This is the third and the last post in a series about the architecture of real-world recommendation systems developed at FAANG and other top tech companies. The first post covered the serving side, and the second post covered feature logging and training data generation. And this post will cover the very last stage — modeling.
8. Modeling
Modeling is the stage that takes a training dataset and spits out a model which can be used during the scoring stage on the serving side.
Modeling is what most people imagine when they are talking about machine learning (though, as you can see, this is just one of the eight stages and overall, a small part of the large system). This is the stage that involves loading and manipulating data in Jupyter notebooks using tools like pandas/sklearn/pytorch etc. This is the stage that requires deep statistical understanding, and this is also the stage where most of the innovations in neural networks apply more directly.
There is enough detail in this stage that it’s better to further decompose it in three substages:
- Problem formulation
- Data preparation
- Algorithms
Let’s go through these substages one by one.
8.1 Problem Formulation
As discussed earlier, one of the biggest challenges with personalization is that no one knows what the correct label should be. And asking users doesn’t work, at least not well enough to be the primary solution. So effectively, everyone has to resort back to using user actions as the labels.

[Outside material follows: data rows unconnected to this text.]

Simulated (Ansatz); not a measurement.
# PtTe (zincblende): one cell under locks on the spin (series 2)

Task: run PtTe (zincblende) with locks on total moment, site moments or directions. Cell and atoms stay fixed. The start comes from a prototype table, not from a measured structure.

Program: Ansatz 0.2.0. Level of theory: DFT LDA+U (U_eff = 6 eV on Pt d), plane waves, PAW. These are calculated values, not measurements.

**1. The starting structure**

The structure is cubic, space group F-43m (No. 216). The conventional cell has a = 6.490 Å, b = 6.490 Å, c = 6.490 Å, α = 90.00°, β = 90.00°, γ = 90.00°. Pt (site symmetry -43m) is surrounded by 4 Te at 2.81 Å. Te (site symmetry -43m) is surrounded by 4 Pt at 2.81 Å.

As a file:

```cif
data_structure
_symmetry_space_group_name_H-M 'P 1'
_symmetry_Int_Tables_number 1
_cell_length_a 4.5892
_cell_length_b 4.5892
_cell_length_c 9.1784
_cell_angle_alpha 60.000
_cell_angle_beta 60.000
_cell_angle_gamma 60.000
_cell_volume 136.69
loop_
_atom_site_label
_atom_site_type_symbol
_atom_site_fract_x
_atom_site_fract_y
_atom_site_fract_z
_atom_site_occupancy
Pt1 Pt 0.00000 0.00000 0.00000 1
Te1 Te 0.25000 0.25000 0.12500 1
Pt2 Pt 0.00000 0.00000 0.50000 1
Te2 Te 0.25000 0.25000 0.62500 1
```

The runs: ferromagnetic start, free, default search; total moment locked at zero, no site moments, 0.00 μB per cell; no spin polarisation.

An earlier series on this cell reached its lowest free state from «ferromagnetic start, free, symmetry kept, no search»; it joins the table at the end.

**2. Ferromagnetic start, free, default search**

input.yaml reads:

One of the most important decisions for a modeling engineer is to decide which actions they want to use as labels — e.g., should the goal be to predict the probability of the user clicking the product, or should the goal instead be to predict the probability of user adding the product to the cart. Usually, all such actions live on the spectrum of data volume and signal noise. Heavier signals (e.g., buying a product) are often high signal but they are extremely sparse and so training good models using them doesn’t work. Lighter signals on the other hand (e.g., click, or watch a view for 5 seconds) are a lot more abundant, but each signal instance is a lot noisier. And it’s not just a linear spectrum; there are more considerations too. Some examples:
- Some users never perform some actions. For instance, there are many people out there who might never “like” something on a social product — not because they don’t like the content but simply because they don’t want to broadcast the kind of content they like to read. If the ranking problem is predicting the probability of ‘Like’, for a large chunk of users, the scores will always be zero — not because the models are wrong but because those users are truly not going to take the action of “Like”. And the system might incorrectly interpret that as a user not likely to enjoy the content. The system may end up showing literally random garbage to such people.
- The rewards / costs of various actions are different. For instance, if user were to see just a single thing that they found offensive which they downvote or report, that may completely kill their experience even if they had enjoyed a couple of stories in the same session.
As a result of this, a common technique is to not build one model that predicts one particular action but instead to build multiple models, one for each action that you care about (e.g., “click”, “add to cart”, “buy”, “report”) and combine their scores using some formulae, like:score =
p(click) + 2*p(add to cart) + 10*p(buy) - 50*p(report)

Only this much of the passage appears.